Despite outward appearances, there is (really!) another release of vCalc in the works. I'm not going to be so silly as to speak to a timeline (probably 2006Q2), but here's a brief list of planned features for the next release or two:
- Constant Library - A library of a few hundred constants.
- Interface improvements - The current UI is functional but rather plain both in appearance and the interactivity it supports. The next version of vCalc will dress up the UI bit and start the process of making it more interactive.
- Macro Recorder - To aid programming, there's a macro recorder that records sequences of commands as programs written in the language described above.
- New Data Types - There are more first-class data types, including complex numbers, lists, tagged numbers, and programs.
- User Programability - There's a user programming language including conditional branches, loops, and higher order functions. This language looks a lot like a lexically scoped variant of RPL, the language used by HP in its more modern calculators.
- Better interoperability with other data sources - This means import/export of CSV, through both the clipboard and by file.

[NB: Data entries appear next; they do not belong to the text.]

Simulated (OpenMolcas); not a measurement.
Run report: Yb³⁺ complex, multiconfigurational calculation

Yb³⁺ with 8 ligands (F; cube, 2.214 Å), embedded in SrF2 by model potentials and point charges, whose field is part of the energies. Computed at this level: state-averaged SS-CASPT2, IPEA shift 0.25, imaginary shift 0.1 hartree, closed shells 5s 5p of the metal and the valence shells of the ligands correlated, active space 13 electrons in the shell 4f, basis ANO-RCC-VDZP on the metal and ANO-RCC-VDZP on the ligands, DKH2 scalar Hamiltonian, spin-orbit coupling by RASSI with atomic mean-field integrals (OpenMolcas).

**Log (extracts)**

- Financial Math - This is mainly planned to be Time Value of Money. There's actually interface in vCalc 1.0 to support this functionality, but I released vCalc before getting it to work reliably and disabled the code that implements it. This is going to be an ongoing area for devevlopment.
- Infix notation - There needs to be a way to enter an expression like 'sin(x)'. This is both a programmability feature and the core of things like symbolic algebra and calculus.
- Graphics - Function plotting.
In a more general sense, there are a few other issues that are important, but have a slightly lower priority level. These are general issues that are too big to be 'fixed' in one release, but nonetheless are important areas for work. The first of these is performance and the second is openness.
Performance is the easier of the two issues to describe: I want vCalc to be usable to interactively perform simple (mean, max, min, linear regrssion, historgram, etc.) analysis of datasets with 100K-1,000K observations of 10-20 variables each. The worst case scenario means that vCalc needs to be able to manage a in-memory image around 500-600MB in size and be able to compute 20-30M floating point operations within 5-10 seconds. That's a stretch for vCalc, but I think it's doable within a year or two. Right now, development copies of vCalc can reasonably manage 100K observations of 50 variables each. The biggest weakness is the CSV file importer, which is glacially slow: it reads CSV files at around 30K/second. I'll speak to these issuses in more detail later on, but the fix for this will be a staged rewrite of the Lisp engine and garbage collector at the core of vCalc.
The other issue that will have to be fixed over time is the issue of openness. One of the things I'd like this blog to be is a way to communicate with the audience of vCalc users. That means example code, demonstrations of how to use vCalc to solve specific problems, and descriptions of the guts of vCalc, at the very least. For that to be useful, there needs to be an audience, and for there to be an audience the vCalc bits need to be availble for people to use and good enough for them to care about using it. There's a lot to be done between here and there, but I've come to believe that open sourcing parts of vCalc and releasing more frequent development builds of the closed source parts will end up being key. We'll see.